Documents on the Online Desktop

A quick thought about the Online Desktop effort.

I've started using the spreadsheets and documents of Google Docs lately and it has really started to change the way I think about documents.

The elegant simplicity of the revision management and collaboration of editing a Google Document with a group makes forwarding around variations of a Word document (or even an ODF doc) seem ridiculous.

There are a few things I like about Google Documents that I think could be important for the free desktop.

1. Collaboration - the collaboration in Gobby and coming to AbiWord are nice (and real-time), but you still have to find each-other. A google doc just lives on the network. It doesn't have a "home" (beyond a primary account). Everyone invited has equally easy access to it.

2. Organization - rather than a fixed desktop metaphor with a set of folders (which I had been quite satisfied with until now), Google Docs organizes your documents more like email (or Gmail, I suppose) with the most recently edited/created docs at the top of the list. You can order by any other attribute as well. Documents that you're working on are always there at the top, and old stuff just falls away. I'd love it if the documents I work on on my own desktop worked this way as well. Right now, the six-month-old document on my desktop looks exactly the same as the one next to it that I created 10 minutes ago, yet they are not equal.

3. Accessibility - like my IMAP/web-based email, like my jabber accounts, like my whatever-space/book account, the docs I create, share, and edit with Google Documents are accessible from any computer with a web-browser. Given the level of connectivity we enjoy these days, it's surprising that this level of universal access to all of the information on our PCs isn't considered a basic necessity.

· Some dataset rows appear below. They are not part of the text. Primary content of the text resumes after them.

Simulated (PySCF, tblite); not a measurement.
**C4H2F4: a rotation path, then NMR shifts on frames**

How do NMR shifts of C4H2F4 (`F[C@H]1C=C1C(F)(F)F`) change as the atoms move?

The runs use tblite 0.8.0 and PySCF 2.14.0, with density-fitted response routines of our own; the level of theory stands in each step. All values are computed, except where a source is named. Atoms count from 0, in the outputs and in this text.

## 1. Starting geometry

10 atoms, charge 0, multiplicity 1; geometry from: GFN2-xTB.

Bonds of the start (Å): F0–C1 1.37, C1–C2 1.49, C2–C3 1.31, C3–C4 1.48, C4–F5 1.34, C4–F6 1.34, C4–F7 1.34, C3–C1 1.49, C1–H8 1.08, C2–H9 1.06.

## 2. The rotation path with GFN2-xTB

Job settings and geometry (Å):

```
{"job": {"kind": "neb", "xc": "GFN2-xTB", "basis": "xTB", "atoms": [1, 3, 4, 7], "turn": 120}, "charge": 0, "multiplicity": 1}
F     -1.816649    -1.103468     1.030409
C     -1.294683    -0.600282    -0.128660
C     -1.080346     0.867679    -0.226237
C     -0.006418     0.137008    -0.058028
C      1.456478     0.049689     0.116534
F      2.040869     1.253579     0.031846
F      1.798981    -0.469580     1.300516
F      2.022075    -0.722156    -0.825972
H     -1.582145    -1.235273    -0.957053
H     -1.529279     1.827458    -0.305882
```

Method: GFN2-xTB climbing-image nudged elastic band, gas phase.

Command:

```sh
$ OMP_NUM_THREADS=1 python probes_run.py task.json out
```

Of course, there are drawbacks. Google Docs is great for editing documents with limited formatting (though I wouldn't hesitate to write a book using it, and format later - especially given the export options to ODF). WYSIWYG editing can still be pretty annoying on the web and still isn't as solid as most desktop apps.

Also, and perhaps most importantly, it's not running on free software. Well, it's running on a lot of free software (*nix, apache, etc.), but the document sharing software itself is not free. This leads towards the discussion of what "free-as-in-speech services" are, and I'm really not sure.

One one hand, Google has a good API, good import/export (including free/open formats like ODF), so I can get my data in and out without too much fear of lock-in.

On the other hand, I don't have control over a key layer and important aspects of the interface. If Google Docs isn't available in my language, there's nothing I can do. If Google Docs shared my docs with my oppressive government (I'm not suggesting they do, just a hypothetical), there's nothing I can do.

Building free-software alternatives to Google Docs seems like a huge undertaking (to do as well as they have done), but I would have said the same thing about a desktop operating system 15 years ago.

Anyhow, I don't have any grand conclusions. Rather, I just wanted to share some of the impact the use of Google Documents has had on how I think about documents and the network.

If I was to take anything from this, it would be that I don't want the wall to exist between my "desktop documents" that I have created and edited on my own PC (with OpenOffice, Inkscape, etc.) to be completely segregated from any docs I create with an online service. I'm not sure how, but it seems that a document I create on my desktop should show up in my google docs and vice-versa.